A. History and Background.
1. Lake Park was one of the very first places acquired for purposes of a public park by the City of Milwaukee Park Commission headed by Christian Wahl.
2. The plans and design for Lake Park were created in the early 1890’s by the famous Frederick Law Olmsted firm working in conjunction with the City of Milwaukee Park Commission.
3. Lake Park is the only park in Milwaukee County which has been listed on the Federal Register of Historic Places (1993).
4. The concrete arch footbridge spanning Ravine Road (1905) was designed by the famous Wisconsin architect Alfred C. Clas who was also at that time a Park Commissioner and who along with his partner George Bowman Ferry also designed hundreds of famous buildings including Milwaukee’s Central Library, the State Historical Society headquarters building in Madison, the Frederick Pabst Mansion in Milwaukee and the First Unitarian Church in Milwaukee.

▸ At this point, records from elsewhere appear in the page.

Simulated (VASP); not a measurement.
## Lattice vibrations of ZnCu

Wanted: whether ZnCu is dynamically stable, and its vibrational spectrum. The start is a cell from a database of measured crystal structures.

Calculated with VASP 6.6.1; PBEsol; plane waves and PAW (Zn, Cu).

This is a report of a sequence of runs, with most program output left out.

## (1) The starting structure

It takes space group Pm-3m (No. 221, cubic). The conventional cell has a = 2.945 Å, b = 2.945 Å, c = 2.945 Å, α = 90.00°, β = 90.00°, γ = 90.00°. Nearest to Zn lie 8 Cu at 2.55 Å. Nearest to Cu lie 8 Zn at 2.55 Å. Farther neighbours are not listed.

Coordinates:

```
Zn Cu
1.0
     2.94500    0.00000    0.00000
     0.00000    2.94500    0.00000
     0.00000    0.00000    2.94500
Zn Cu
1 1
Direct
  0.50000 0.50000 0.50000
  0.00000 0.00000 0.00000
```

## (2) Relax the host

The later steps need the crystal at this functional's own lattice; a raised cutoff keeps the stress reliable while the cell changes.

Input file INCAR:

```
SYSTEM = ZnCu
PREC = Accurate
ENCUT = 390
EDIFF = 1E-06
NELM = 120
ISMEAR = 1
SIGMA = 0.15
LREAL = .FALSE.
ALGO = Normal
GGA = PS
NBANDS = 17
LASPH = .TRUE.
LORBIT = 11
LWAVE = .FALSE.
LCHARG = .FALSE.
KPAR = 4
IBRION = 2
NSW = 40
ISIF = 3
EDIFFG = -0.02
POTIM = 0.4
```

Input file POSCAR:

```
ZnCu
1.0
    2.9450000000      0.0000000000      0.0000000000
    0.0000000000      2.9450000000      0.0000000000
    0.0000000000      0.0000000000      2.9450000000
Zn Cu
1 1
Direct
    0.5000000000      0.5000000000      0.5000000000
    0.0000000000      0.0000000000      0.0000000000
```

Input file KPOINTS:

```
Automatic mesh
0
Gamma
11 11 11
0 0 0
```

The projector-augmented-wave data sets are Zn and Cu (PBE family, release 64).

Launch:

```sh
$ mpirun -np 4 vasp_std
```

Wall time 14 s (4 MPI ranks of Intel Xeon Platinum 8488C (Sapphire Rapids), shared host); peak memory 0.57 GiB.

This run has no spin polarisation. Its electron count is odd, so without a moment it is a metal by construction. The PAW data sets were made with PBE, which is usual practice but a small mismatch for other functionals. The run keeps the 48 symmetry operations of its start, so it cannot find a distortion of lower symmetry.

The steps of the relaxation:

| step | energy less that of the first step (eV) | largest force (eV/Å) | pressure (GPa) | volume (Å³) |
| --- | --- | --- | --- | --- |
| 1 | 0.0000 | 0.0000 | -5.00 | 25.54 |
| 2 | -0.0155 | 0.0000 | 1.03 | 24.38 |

5. From an engineering standpoint, the footbridge has been described as “an advanced and innovative work of reinforced-concrete bridge engineering,” and as “one of the earliest extant reinforced concrete arches in Wisconsin.”
6. The footbridge is but one structure in a cluster of structures designed to fit together stylistically and functionally, including the Pavilion (1903) and the Grand Staircase (1908).
7. The footbridge spans the largest ravine in Lake Park and connects the north and south portions of the Park. It serves many thousands of walkers, runners and bicyclists. The footbridge is also a special destination for birders especially during the spring and fall migrations.
8. In 1983 Lake Park was designated by the City of Milwaukee’s Common Council as being part of an historic district called North Point North Historic District. The relevant portion of the Guidelines for the North Point North Historic District governing Lake Park requires that, “Every attempt should be made to maintain the historic vehicular and pedestrian circulation system in the park including drives, paths, stairways and bridges.” The Guidelines also provide that, “New parking areas, roadways, paths and bridges should be designed so as to be compatible with the historic character of the park.” Therefore it would be a violation of these Guidelines if the Lake Park Concrete Arch Footbridge were to be replaced with a bridge that is not substantially similar in style to the footbridge that was designed in 1905 by Alfred C. Clas.
9. As evidenced by its heavy usage by people from all over the county and beyond, Lake Park is the crown jewel in Milwaukee County’s Park System, and nothing should be done to diminish its luster.
B. Status of Footbridge Replacement Efforts and Plans.
1. Until the footbridge is rebuilt, Ravine Road below it cannot be reopened due to the potential for spalled concrete falling from the bridge on vehicles or pedestrians below.
2. Based on an in depth inspection report prepared by Graef-USA for Milwaukee County Parks Department, it was determined that rehabilitation of the existing bridge was possible, but that this approach would require the replacement of much of the bridge and that the resulting rehabilitated bridge would have to be fully replaced within 15-25 years. Thus, this approach was deemed by everyone including the Lake Park Friends to be uneconomic and therefore unwise.
3. Following a thorough consideration of options, including a meeting which included representatives of the Lake Park Friends and the Historic Water Tower Neighborhood, the County decided to request proposals for professional consulting services for the planning and design of a replacement bridge (RFP).
4. The RFP calls for: “Complete schematic design plans and associated construction cost estimates for three bridge replacement alternatives:
- One alternative will replace the bridge in-kind to replicate the original design and appearance of the bridge [including the original balustrades].
- The other two alternatives will be new bridge designs that are substantial replications compatible with the historic nature of the Frederick Law Olmsted designed Lake `Park.”
5. In response to the RFP, five proposals were received. On February 10, 2016, the Consultant Selection Committee (which included a representative of the Lake Park Friends) selected GRAEF as the winning consultant. GRAEF’s proposal contains a Project Schedule which outlines various action dates during April, May and June, 2016 involving the various players in the Planning and Schematic Design process. As things progress, this report will be updated to reflect that progress.